Not all toddlers are outspoken, daring and adventurous, some are shy, quiet and reserved.
If your little one gets nervous when meeting new people or struggles to come out from hiding behind your leg whenever a guest calls to the door, there are some things you can do to make them feel more comfortable and confident.
Don’t push them
Don’t force them to interact with people. Telling your toddler to say hi to someone when they don’t want to, isn’t fair on them or even the guest. If you push too much, your efforts will become counterproductive and you will just make your child feel uncomfortable. If you tell them to say hi and they don’t – leave it there. Over time they will pick up the courage to take it a little further.
Don’t label them shy
Avoid putting labels on your child. If they struggle to talk to someone, or hide behind your leg when asked a question, don’t try to diffuse the situation by saying ‘oh, they’re just being shy’. Once you label it, your youngster will become it. Instead say something like ‘oh, she doesn’t want to talk today, maybe next time’.
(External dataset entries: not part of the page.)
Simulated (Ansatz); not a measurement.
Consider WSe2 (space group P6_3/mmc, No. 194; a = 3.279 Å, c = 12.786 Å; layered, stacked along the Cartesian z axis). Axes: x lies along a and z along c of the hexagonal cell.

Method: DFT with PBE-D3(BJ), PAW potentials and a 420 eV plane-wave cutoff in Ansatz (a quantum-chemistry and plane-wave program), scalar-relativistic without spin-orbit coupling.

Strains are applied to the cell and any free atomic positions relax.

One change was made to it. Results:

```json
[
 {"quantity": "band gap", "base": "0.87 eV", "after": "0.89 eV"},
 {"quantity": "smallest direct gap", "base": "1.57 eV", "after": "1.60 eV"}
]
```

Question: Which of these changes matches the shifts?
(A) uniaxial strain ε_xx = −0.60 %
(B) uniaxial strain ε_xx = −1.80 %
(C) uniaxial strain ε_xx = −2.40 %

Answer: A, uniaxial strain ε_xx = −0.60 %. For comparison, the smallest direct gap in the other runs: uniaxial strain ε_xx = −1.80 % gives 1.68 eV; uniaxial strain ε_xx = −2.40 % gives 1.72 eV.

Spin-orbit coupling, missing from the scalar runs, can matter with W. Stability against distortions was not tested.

Don’t request them to perform
If you are aware that your little one feels uncomfortable in front of lots of people, don’t expect them to feel ok when you ask them to show off something they learnt in preschool. If you really want to them to do a dance they learnt or to display how well they are at writing, don’t order them to do it, ask politely and see how they respond. If they say no, don’t force it. They will feel just worse, embarrassed and maybe even develop a complex about the fact that they are shy.
Don’t interrupt them
If they are asked a question by someone, don’t answer for them. Give them a chance to gather their thoughts. If you are constantly answering for them, you will override their ability to be able to speak up. Some children are simply quiet and need a chance to voice their opinion. But if they know you are simply going to answer for them, they won’t bother trying.
There is nothing wrong with being shy, it is just who your little one is. Remember, you aren't trying to change your little one, you are simply helping them to feel more confident and comfortable in social situations.